Premier Christy Clark is in a lot of trouble -- especially if she loses the Chilliwack byelection to the Conservatives which, with John van Dongen crossing to the Conservatives, is almost a certainty.

That she's in trouble anyway has been (finally) canvassed by the mainstream media. The HST has been a horrifying failure. There's no way the average taxpayer can accept the proposition that it must stay in effect until a year this April.

The Liberals are in a trap of their own making. If, as they swear up and down, the HST wasn't on the their "radar" in the 2009 election but came about like a flash of light a month or two later, then why cannot it be disbanded as quickly as it happened? If, as most people believe, including me, that it was in the works long before 2009, then Campbell and then-finance minister Colin Hansen had been preparing the HST months before the election, then the Liberals won an election by deception.

If they did indeed have a Damascus-like conversion, then why does it take two years to get out of it? The Liberals can't have it both ways.

And now, as if to compound the sense of disarray and erosion, their Finance Minister Kevin Falcon is hemming and hawing about whether he'll even run for office next election.

The poisoned chalice

The Clark government has been stumbling from the moment Premier Clark was sworn in. Not all of that was her doing, of course. She was handled a poisoned chalice by the disgraced Gordon Campbell. The fact remains, however, that Premier Photo-op has stumbled from one goof to another since the beginning and she will pay the price, perhaps sooner than we think. The reason has to do with our system of government.
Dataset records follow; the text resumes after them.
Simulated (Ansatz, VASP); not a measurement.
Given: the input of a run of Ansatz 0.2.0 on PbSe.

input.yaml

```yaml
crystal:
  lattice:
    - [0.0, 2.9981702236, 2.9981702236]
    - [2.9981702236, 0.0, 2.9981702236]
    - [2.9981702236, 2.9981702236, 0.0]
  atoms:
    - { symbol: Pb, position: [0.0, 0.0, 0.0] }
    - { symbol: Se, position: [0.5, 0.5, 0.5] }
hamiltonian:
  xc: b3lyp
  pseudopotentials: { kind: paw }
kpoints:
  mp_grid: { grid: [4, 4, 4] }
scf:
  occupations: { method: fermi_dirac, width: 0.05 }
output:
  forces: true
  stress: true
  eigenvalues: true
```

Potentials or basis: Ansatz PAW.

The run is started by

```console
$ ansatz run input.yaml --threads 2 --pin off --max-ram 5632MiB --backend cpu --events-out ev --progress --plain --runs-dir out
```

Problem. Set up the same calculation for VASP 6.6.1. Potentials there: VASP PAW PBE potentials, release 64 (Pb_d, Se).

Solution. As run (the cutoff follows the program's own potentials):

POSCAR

Under first-past-the-post, the government must fall if it loses a money vote or one of confidence. This means that the backbench must support the government when it's nut-cutting time.

So far as I can tell, only once in Canadian history has a prime minister/premier with a majority been turfed out because he couldn't command a majority anymore, and that was Sir John A. Macdonald in the wake of the Pacific scandal in 1873 when party discipline wasn't nearly as rigid as it is today.

This doesn't mean that a first minister cannot be driven from office without losing a vote, as seen in recent years in B.C. with premiers Vander Zalm and Glen Clark.

For one to understand the reasons first ministers can thusly be turfed, one needs to understand the system.

In first-past-the-post, the backbenchers have no power to really affect policy. They can raise hell at caucus meetings, but rarely does that affect government policy. Moreover the backbencher has promotion on his mind and hesitates to upset the applecart otherwise known as the premier.

The methods of compulsion are varied and brutal. The recalcitrant backbencher thinks that he is better, indeed much better, qualified to be in cabinet than those already there. It's as Napoleon said, "Every French soldier carriers a marshal's baton in his knapsack."

One of the problems is that government backbenchers have little if anything to do. This calls for make work projects to keep "idle hands from doing the devil's work." Some backbenchers, Ralph Sultan of West Vancouver comes to mind, really believe that these projects are important to the government, but most know that it's all bullshit.

During relatively quiet times the backbencher, like the hopeful player as the captain creates the team, is pointing to himself as worthy of attention. There are goodies to be had which enhance the hopeful's chances of making the team.

The best one, short of cabinet, is to be made a parliamentary secretary to a minister which pays more than the MLA's stipend and gets the backbencher's presence closer to the action. Then there is the whip and the deputy whip -- two jobs where there isn't anything to do except deposit a bigger paycheque. Even when Campbell had an over 70-seat majority, these "jobs" were filled. There is the deputy speaker and the chairman's spots to hand out to boys and girls whom the premier wants to be ever so nice to him and cabinet.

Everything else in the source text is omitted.